Ensuring the accuracy of this information is the first step to optimizing your billing process.

Speedy Invoicing Helps Get You Paid Sooner

Speed is always of the essence. The faster you get paid, the sooner you’ll have access to cash flow for other projects or products. Invoicing right after services are rendered or products are delivered increases the odds that your satisfied customers will pay for your services, creating a smooth, efficient billing process.

This also means that accuracy can influence the speed at which your invoices are sent. Having access to accurate, up-to-date data allows you to communicate with your clients in a timely manner. 

Otherwise, your invoices could be delayed until expense reports are updated or other information is collected.

How Can You Improve Your Invoicing Process?

Improving your invoicing process will demand that you keep speed and accuracy as your two highest priorities. You can accomplish this in several ways:

Use Professional, Well-Formatted Invoices

First, your invoice should be a reflection of your company. It should include your logo, your business information, and any other details necessary to highlight the unique features of your business. 

A professional invoice can give your business an added layer of legitimacy, which may encourage your clients to pay quickly for their services.

At the same time, you’ll want to keep your invoices clean, clear, and well-organized. A well-formatted invoice should be self-explanatory and easy to navigate, leaving no room for confusion. 

In fact, some companies put the word “invoice” in bold at the top of each document to leave no room for interpretation.

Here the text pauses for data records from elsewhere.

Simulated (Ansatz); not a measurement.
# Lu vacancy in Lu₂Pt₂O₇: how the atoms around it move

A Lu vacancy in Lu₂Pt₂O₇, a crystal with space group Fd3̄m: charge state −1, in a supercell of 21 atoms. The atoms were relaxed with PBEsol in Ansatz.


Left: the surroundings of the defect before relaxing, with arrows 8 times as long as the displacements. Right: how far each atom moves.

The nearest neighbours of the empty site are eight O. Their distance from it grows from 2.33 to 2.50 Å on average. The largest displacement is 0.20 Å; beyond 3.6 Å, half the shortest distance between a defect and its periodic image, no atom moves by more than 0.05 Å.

Include Important Details to Limit Client Confusion

A well-formatted invoice should include all relevant details to minimize any confusion about the services rendered or the payment process.

Specifically, this means that your invoice should clearly delineate the products purchased or services rendered. Make sure each item can easily be matched to a specific product or service and include the price of each.

Additionally, your invoices should also include details about the payment process, like what types of payment you accept, payment deadlines, and any charges for late fees. 

Not every business will assess late penalties, of course, but you should always be clear about deadlines and payment terms so that customers understand what to expect.

Outsource Your Invoicing Process

Of course, one of the simplest ways to optimize your invoicing process is to let the professionals handle it. 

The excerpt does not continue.